Roaring laughter filled room 119 of the Communication Building on the evening of April 5 as audience members watched the punk rock sci-fi comedy “Repo Man,” the ninth film of the Wednesday night WICKED! Film Series this semester.

While the audience usually consists of NAU students and faculty members, Flagstaff residents are also welcome to attend the screenings. Oscar Duke is not a student but joined the screening of “Repo Man” after learning about the series from their friend.

“A friend invited me to this first film,” Duke said. “I thought it was a good precursor to the following films.”

“Repo Man” was the first film in the comedy phase of the screening series titled, “This is Funny to You?” Directed by Alex Cox, “Repo Man” was released in 1984 and depicts a young man in Los Angeles who enters the dark and intense world of car repossession, and the extraterrestrials that come with it.

The film features a classic ‘80s punk soundtrack with music from Black Flag and Circle Jerks, as well as a main theme song from Iggy Pop. The high-energy music matches the film’s car chases and subversive themes. 

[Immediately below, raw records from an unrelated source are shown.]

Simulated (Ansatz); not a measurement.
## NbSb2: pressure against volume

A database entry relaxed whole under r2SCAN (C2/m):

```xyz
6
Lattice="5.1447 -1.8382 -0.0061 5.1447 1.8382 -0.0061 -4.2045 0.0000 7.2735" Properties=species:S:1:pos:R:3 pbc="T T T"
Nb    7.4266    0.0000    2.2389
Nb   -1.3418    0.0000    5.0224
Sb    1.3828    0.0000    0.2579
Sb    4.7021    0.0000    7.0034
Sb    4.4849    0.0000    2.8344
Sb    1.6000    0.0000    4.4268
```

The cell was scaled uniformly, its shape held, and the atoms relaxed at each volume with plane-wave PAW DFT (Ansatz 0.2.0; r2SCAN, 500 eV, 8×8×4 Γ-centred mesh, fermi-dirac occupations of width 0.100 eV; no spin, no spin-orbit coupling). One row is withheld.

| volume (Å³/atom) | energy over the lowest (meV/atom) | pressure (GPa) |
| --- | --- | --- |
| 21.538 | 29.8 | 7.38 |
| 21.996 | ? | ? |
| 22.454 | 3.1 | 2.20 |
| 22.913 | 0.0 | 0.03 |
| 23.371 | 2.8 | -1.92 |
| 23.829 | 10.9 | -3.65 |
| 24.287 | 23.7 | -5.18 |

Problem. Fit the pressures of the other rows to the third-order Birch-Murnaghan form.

“Repo Man is a cult masterpiece,” Duke said. “Making fun of consumerism, ‘80s masculinity and poverty in Los Angeles, its ingenuity with using black comedy and just zany, ridiculous comedy is amazing.” 

The screenings occur weekly at 7 p.m. and feature a wide cinematic spectrum. Topics range from psychological thrillers like Lee Chang-dong’s 2018 film Burning,” to classic horror like Georges Franju’s 1960 film “Eyes Without a Face” and goofy comedies like David Wain’s 2001 film “Wet Hot American Summer.”   

Senior Lucas Lehman is the host and coordinator of the film series which he introduced in fall 2022. Lehman said after seeing a series of Jean-Luc Godard films screened in homage of the late director’s groundbreaking work, he was inspired to conduct a similar project.

“I’d always loved having people over to watch movies and doing movie nights with friends, but it was always on TVs,” Lehman said. “I thought it would be a great idea to do it on the big screen for free where everyone can come.” 

Room 119 is a lecture hall with a large projector screen and a strong speaker system. Lehman said he chose films from either his own personal DVD collection or from what is available in the library.

The series began with a concept surrounding femininity and horror with the French-Belgian cannibal film “Raw.” The 2016 film depicts a young woman entering into veterinary school, where she goes through a process of horrifying self-discovery.

However, as he planned the spring programming, Lehman decided to depart from this theme and bring in more variety. Instead of showing one genre, Lehman split the series into four weeks of one category at a time, with psychological thrillers, then Japanese horror and ending with comedies. 

“I wanted to have not more people come at once, but more people in general wanting to come,” Lehman said. “Showing one genre would bring only people who like that genre. I wanted to add variety and then get variety.”  

The genre was not the only shift Lehman made since last semester. In spring, he began an independent study course which allowed him to earn class credit for his work on the film screenings. Lehman said this motivated him to expend more resources into promoting the series, including printing brochures and creating a social media account. 

Lehman edited his own trailers and pre-show videos to entertain audience members who came early. He also reached out to professors to request they offer extra credit to students who attend. 

“I think it’s really cool that I could do that,” Lehman said. “It makes me wonder if other students who have a side project going could do something like this.” 

Although Lehman is graduating this year, the film series will continue with a new host. Sophomore Austin Lopez said he will continue the thematic aspect of the series and would additionally like to introduce his own twist. 

“I want to keep a theme in place for the different films I show,” Lopez said. “I would also like to have mystery screenings where I show films that are unannounced until the day of the screening and have others choose certain films to watch during certain weeks.” 

Lopez said he would like to pair his chosen films with a related short film that he would screen before the movie, which he previously did when screening films at his high school. 

As he was interested in screening movies as well, Lopez said he approached Lehman during the early stages of the WICKED! Film series. After that, Lehman guided Lopez through the process of promoting the series and getting approval for the films. 

“I know I’d love to keep the ball rolling with this incredible opportunity,” Lopez said. “Providing the public with experiences that they may have not otherwise known about if not promoted or held for free in a convenient way, such as an on-campus screening, is one of the many things I want to do to leave an impression on either film students or students in general.” 

The WICKED! Film Series will continue on April 12 with “Hey, Stop Stabbing Me!,” a low-budget horror comedy from 2003, which will be followed by “Be Kind Rewind” the next week. On April 26, “Wet Hot American Summer,” a 2001 teen comedy about camp counselors and their chaotic last day of summer, will be the final screening of the series this semester.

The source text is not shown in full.